Learn Last Kiss on guitar
This post is a tutorial on how to play the Pearl Jam version of Last Kiss on guitar.
I've rated this tutorial to be at about a 2/10 difficulty rating because this song uses four chords (G–Emin–C–D) and has one strumming pattern throughout the entire song. I suggest that you have about 5 songs under your belt before you start learning this song.
What skills are required? What are the benefits to learning Last Kiss?
Last Kiss is a great song for helping you become more familiar with the ever-popular G–Emin–C–D chord system, and of course, the folk strum. I recommend having about five songs under your belt before you attempt this song (check out some of my 0/10 songs or my 1/10 songs).
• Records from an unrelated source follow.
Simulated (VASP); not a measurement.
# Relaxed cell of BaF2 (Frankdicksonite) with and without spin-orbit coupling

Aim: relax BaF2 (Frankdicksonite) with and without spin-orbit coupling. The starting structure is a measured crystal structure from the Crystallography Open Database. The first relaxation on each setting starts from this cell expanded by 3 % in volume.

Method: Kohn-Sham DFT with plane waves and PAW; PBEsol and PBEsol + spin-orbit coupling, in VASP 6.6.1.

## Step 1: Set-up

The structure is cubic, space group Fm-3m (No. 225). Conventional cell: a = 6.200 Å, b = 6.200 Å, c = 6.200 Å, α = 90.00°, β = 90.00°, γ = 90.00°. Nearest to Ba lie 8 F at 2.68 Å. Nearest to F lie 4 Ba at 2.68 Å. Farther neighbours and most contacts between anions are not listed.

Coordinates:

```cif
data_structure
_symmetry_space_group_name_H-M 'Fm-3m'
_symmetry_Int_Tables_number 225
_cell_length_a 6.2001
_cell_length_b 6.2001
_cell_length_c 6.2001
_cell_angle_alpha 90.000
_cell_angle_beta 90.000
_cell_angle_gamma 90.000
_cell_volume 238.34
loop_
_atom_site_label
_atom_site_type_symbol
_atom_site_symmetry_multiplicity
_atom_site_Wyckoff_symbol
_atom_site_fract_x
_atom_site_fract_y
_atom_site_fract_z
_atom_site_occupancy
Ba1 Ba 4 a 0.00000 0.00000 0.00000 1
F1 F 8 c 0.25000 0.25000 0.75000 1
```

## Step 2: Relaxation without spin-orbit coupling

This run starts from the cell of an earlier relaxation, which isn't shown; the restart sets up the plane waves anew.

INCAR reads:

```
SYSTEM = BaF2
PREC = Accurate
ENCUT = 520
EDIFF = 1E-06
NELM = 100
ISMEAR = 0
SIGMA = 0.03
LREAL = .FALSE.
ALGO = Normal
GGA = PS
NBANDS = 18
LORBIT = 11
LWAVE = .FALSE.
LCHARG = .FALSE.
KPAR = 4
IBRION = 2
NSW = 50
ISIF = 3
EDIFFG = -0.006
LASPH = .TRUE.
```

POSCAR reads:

Highly recommended: Download a copy for yourself
Pearl Jam probably isn't gonna be too terribly offended if you got a pirated copy of this song, or if you do the music streaming thing, but I think there are benefits to downloading your own copy. For one, you can pop the song into Capo and slow the music down while you're learning it, and for two, it's good karma. Here's some links:
Getting familiar with and approaching Last Kiss
Last Kiss has just one chord progression and one strumming pattern. It repeats throughout the entire song. I think it's best to be familiar with a song before playing it, as doing so makes the entire process go much faster. In fact, I recommend that you spend time memorizing the lyrics, as that always helps me learn a song faster.
Approaching Last Kiss
Now it's onto the good stuff! We are going to work on the strumming pattern first, the chord progression next, and then we'll discuss the particulars of playing along with the recorded version of the song.
Here's where you can find all these chunks on the YouTube video, (posted below for your convenience):
Strumming Pattern — 2:58
Chord Progression — 6:03
Song Discussion — 6:46
How to practice the chord progression
If you have the chord progression and the strumming pattern together at a slow-ish tempo, it's time to start solidifying the mechanics. It's super important that you don't take the progression too fast, right after you learned it. You need to get used to the movements of your hands. I recommend playing it slower than you want to, at first. You can always speed it up later.
Push the tempo to master the chord progression
Make sure that you can play the verse note-perfectly at a slow tempo before you speed it up. Why? Well, if you speed up a mistake, it'll still be a mistake, but of course it'll be a fast mistake. If you could speed it up so that it is about 10-15 BPM faster than the record, you'll easily be able to play along to it. In fact, if I were teaching a student how to play this song and he could play it that fast, I'd say congrats!
Troubleshooting Last Kiss
"The strumming pattern is totally tripping me up. Help!"
I won't even begin to lie to you: Strumming is one of the hardest skills to learn to master in the acoustic rhythm guitar style. My top suggestion would be to find a good guide (I can help you do this, really quickly), but if you need a bit more automated way to learn strumming, try this video out:
"The C chord is super difficult to play."
Overall, there are seven basic chords that you can learn on guitar. C major, as it turns out, is the hardest of these seven chords. If this chord is giving you some trouble, as it would many other beginners, I recommend having just a little bit of patience with it. The more time you spend playing guitar, the easier this chord will get.
Of course, the C chord might just be too much of a stretch for you right now, and that's okay. If you can get the chord sounding about 75% clear, that's good for now and you should count that as a win. To get there, here are some suggestions:
- Play on your fingertips.
- Try to get your fingers as close to the frets as possible.
- Try to adjust the angle of your wrist by about a quarter of an inch up or down. This helps some people, but honestly, keeping your wrist straight works for 90% of all the students I work with.
Here are a couple of high resolution photos of the C chord, to help you out:
"How on earth do I take the chord progression slower? That's hard."
It's not as hard as you might think. The chord progression is easy to do when you're playing along to the song, and that's made easier simply by applying a specific workflow, one of my personal favorites: Capo 10.
"I've got the strumming pattern at a slower pace, but how do I take it faster?"
Ahhhhh, workflows! Workflows are all about how to practice in a more effective way, which is the cornerstone of the way I like to teach guitar. With the right workflows, you can speed up the strumming to be faster in half the amount of time than will most other beginners.
"How will I know if I've mastered this song?"
When you play along with the recording, you've got this song. Yay!